The patch’s irrigation system, which is fed by a small stream, also requires cooperation. Women with upstream plots could sabotage those downstream by diverting the flow of water, while women with downstream plots could block the flow of water to flood the entire patch, causing siltation and saturation to destroy the crop. In addition to taro, harmony is cultivated in the taro patch; here, all women are considered equal, regardless of age or bloodline. This sense of peace permeates into family and village relations, which fortifies the role of women as the glue holding the village together. While much of our time in Palau has centered on things in the water, for me this lesson reinforced the duality of land and sea; that communities cannot survive on fish alone.
After saying goodbye to our gracious weekend hostesses, we headed to Palau’s foremost ‘eco theme park’ in the state of Ngardmau. A treacherous hike down steep steps and a slick rock face adjacent to a rushing river led us to a magnificent waterfall. The waterfall, a cultural heritage site of Palau, is reason enough to visit the conservation area. Recently, however, the area has been opened to tourism development by a Korean company that operates an adventure-based ‘eco theme park’, complete with a zipline and jungle ‘monorail’ (imagine the exact opposite of Disney World’s monorail).
Whether these attractions enhance the conservation area is up for debate. While Ngardmau state collects $10 from all visitors who enter the conservation area, tourists can choose to spend an additional $80 to zip to the waterfall from above the trees or $30 to ride the monorail to and from the waterfall. In addition to generating capital from Palau’s natural endowment, the Korean company has left its cultural footprint on this Palauan heritage site. On the deck overlooking the waterfall, placards tell the story of “The Love of the Two One-eyed Fish” – a Korean folklore that has nothing to do with Palauan culture. This “ecotourism” experience made me think that, with appropriate permission and permitting, any outsider can obscure the cultural significance of an area, and even at a profit; that “ecotourism” can be manifested in a number of ways along spectrums of ecological and social sustainability.

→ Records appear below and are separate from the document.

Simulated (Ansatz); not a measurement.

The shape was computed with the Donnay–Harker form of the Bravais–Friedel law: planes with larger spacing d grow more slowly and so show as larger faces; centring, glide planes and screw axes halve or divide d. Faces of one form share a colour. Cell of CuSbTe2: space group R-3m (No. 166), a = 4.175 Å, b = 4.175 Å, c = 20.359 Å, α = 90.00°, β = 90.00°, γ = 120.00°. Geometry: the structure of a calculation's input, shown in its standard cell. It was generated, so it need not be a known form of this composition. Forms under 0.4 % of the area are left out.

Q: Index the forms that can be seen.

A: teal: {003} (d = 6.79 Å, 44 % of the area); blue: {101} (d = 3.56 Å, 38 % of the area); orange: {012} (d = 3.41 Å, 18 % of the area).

All in all, today we saw two extremes of ecological and social development in Palau. From the modest, traditional taro patch to the publicized, foreign ecotourism venture, we peered into Palau’s historical past and potential future in the span of a few hours. This dichotomy leaves me both hopeful and concerned for the future of Palau. My hope emanates from witnessing the continued reliance on traditional practices for subsistence in an increasingly developed environment. And although the eco park may present employment opportunities for Palauans, my concern stems from observing the power of money in cultural and environmental erosion behind the guise of ecotourism. But based on the people we have met in our time here, I remain hopeful that the future of Palau and its cultural and environmental protection are in capable hands.